Academy of Sciences ‘Doesn’t Own’ its Moscow Headquarters

Kremlin and St. Basil's

(Moscow Times – themoscowtimes.com – Anna Dolgov – November 29, 2013) The Russian Academy of Sciences, or RAN, doesn’t have ownership rights over its landmark building on Vorobyovy Gory and may lose the premises to a new federal scientific affairs agency, a news report said Friday.

The State Property Agency had been looking for a building to house the newly-minted Federal Agency for Scientific Organizations, created under a law on academic reforms adopted earlier this fall, and has discovered that the Academy’s towering building on the hills above the Moscow River might be an appropriate venue, Kommersant reported.

Nicknamed “the brains” for its ornate geometrical gilded sculpture on top, the building has been occupied by the academy since its construction in the 1960s. But during an investigation over the past month, state property officials found that RAN has no legal claim to either the building or its land, and that the lot is not listed in the federal property registry.

RAN’s head, Vladimir Fortov, said that the property was originally built for the academy and, as such, they have a right to occupy it. He declined any knowledge of the property investigation.

But an unidentified official at the State Property Agency said that the academy had failed to register its property rights on the basis of its long-time occupancy, and now the Federal Agency for Scientific Organizations may get its chance to claim ownership rights.

The process of registering a new owner “may take years,” the official added.
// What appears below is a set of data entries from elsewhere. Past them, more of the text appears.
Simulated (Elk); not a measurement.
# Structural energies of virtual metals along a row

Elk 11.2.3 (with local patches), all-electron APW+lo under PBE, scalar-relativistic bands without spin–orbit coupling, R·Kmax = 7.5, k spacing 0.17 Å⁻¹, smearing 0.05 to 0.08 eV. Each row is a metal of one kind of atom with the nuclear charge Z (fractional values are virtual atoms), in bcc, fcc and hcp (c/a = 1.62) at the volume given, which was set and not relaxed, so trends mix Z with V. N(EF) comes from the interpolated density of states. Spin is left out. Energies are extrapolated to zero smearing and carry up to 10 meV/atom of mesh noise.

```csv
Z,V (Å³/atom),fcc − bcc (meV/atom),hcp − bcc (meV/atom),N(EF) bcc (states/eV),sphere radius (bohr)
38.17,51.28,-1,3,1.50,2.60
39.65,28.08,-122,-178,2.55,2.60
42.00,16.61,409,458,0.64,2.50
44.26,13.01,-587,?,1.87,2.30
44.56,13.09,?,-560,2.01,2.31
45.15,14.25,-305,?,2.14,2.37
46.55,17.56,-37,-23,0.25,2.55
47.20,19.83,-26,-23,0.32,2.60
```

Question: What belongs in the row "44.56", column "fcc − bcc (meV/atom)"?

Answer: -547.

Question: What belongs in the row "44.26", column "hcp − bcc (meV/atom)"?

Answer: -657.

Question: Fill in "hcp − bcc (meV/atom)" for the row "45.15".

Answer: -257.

The Academy had applied for a title for the building this summer, but the Moscow property registration department has turned down the request, saying that the academy failed to demonstrate grounds for its claim.

Control over scientific institutions’ property is the most hotly disputed part of the recent academic reforms. Some critics say that handing over research institutions’ prime real estate to government agencies will subjugate the scientific community to state bureaucrats.